That said, AWS’ new customer pipeline remains healthy and robust, Olsavsky said.
“There are many customers continuing to put plans in place to migrate to the cloud and commit to AWS over the long term,” he said.
Amazon CEO Andy Jassy, who just finished his first full fiscal year as the company’s top executive, was asked about how he sees the AWS business changing, and he responded by saying most enterprises are acting cautiously.
“You see it with virtually every enterprise,” Jassy said. “And we‘re being very thoughtful about streamlining our costs as well. And when you are being cautious, you look for ways that you can spend less money.”
The reality is that Amazon has built its business, AWS in particular, as a way to help customers find a way to spend less money, Jassy said.
“We are not focused on trying to optimize in any one quarter or any one year,” he said. “We’re trying to build a set of relationships and businesses that outlast all of us. And so if it’s good for our customers to find a way to be more cost-effective in an uncertain economy, our team’s going to spend a lot of cycles doing that.”
That ability to help customers be more cost-effective is something Amazon has talked about since launching AWS in 2006, Jassy said.

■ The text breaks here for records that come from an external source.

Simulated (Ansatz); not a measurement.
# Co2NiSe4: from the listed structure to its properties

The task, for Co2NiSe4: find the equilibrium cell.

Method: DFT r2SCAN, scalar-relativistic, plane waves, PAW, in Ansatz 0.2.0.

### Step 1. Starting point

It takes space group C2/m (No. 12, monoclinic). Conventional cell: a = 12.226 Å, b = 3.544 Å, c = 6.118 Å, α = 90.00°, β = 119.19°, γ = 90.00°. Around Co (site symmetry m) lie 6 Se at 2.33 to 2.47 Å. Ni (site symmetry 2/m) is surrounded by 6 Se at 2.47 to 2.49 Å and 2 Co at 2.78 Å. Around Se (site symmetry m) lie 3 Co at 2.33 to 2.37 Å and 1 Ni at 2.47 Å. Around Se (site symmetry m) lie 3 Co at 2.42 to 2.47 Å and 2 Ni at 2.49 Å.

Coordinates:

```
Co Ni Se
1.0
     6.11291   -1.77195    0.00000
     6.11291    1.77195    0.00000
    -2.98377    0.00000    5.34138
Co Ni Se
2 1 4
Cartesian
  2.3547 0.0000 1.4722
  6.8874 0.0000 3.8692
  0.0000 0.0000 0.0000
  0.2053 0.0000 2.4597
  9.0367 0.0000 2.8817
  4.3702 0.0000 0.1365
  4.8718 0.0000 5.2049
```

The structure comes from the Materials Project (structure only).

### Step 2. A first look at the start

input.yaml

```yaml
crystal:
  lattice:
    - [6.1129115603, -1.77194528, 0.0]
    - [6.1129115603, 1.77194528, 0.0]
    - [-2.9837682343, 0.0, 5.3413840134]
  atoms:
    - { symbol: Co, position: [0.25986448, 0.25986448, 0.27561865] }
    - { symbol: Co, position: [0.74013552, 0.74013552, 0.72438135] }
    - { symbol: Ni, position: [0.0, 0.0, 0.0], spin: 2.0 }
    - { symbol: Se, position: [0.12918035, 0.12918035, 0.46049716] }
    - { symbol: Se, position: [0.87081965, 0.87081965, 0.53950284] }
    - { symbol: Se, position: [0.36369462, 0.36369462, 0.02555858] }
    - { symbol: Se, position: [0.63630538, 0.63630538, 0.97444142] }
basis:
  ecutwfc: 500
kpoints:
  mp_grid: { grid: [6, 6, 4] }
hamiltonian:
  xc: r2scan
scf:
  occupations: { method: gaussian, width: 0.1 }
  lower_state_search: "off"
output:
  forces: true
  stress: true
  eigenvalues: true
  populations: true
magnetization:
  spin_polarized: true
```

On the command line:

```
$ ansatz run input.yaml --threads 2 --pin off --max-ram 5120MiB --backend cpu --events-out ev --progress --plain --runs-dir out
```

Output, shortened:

“When it turns out you have a lot more demand than you anticipated, you can seamlessly scale up,” he said. “But if it turns out that you don’t need as much demand as you had, you can give it back to us without paying for it. And that elasticity is very unusual. It’s something you can’t do on-premises, which is one of the many reasons why the cloud and AWS are very effective for customers.”
AWS has a very robust customer pipeline, with new customers and migrations set to happen, and as many companies use times of uncertainty to look at how to reinvent their businesses and improve customer experience, that often means moving to the cloud, Jassy said.
While AWS is the only large cloud company to break out its cloud business numbers, Jassy said AWS still has significantly more absolute dollar growth than anybody else in this space.
“And I think some of that’s a function of the fact that we just have a lot more capability by a large amount, with stronger security and operational performance and a larger partner ecosystem,” he said. “So I think it’s also useful to remember that 90 [percent] to 95 percent of the global IT spend remains on-premises. And if you believe that that equation is going to shift and flip, I don’t think on-premises will ever go away. But I really do believe in the next 10 to 15 years that most of it will be in the cloud if we continue to have the best customer experience. ... It means we have a lot of growth in front of us in the AWS business.”
For its fourth fiscal quarter 2022, which ended Dec. 31, Amazon reported revenue of $149.20 billion, up 9 percent over the $137.41 billion the company reported for its fourth fiscal quarter 2021.
Amazon reports its business as three segments. The AWS segment revenue for the quarter was $21.38 billion, up 20 percent over last year. Amazon’s North American segment revenue was $93.36 billion, up 13 percent over last year, while international segment sales fell 8 percent to $34.46 billion.
GAAP net income for the fourth quarter was $278 million, or 3 cents per share, down significantly from the $14.32 billion, or $1.39 per share, the company reported last year.
For the full fiscal year 2022, Amazon reported total revenue of $513.98 billion, up 9 percent compared with $469.82 billion in fiscal year 2021.
This included AWS segment sales of $80.10 billion, up 29 percent; North American segment sales of $315.88 billion, up 13 percent, and international sales of $118.01 billion, down 8 percent.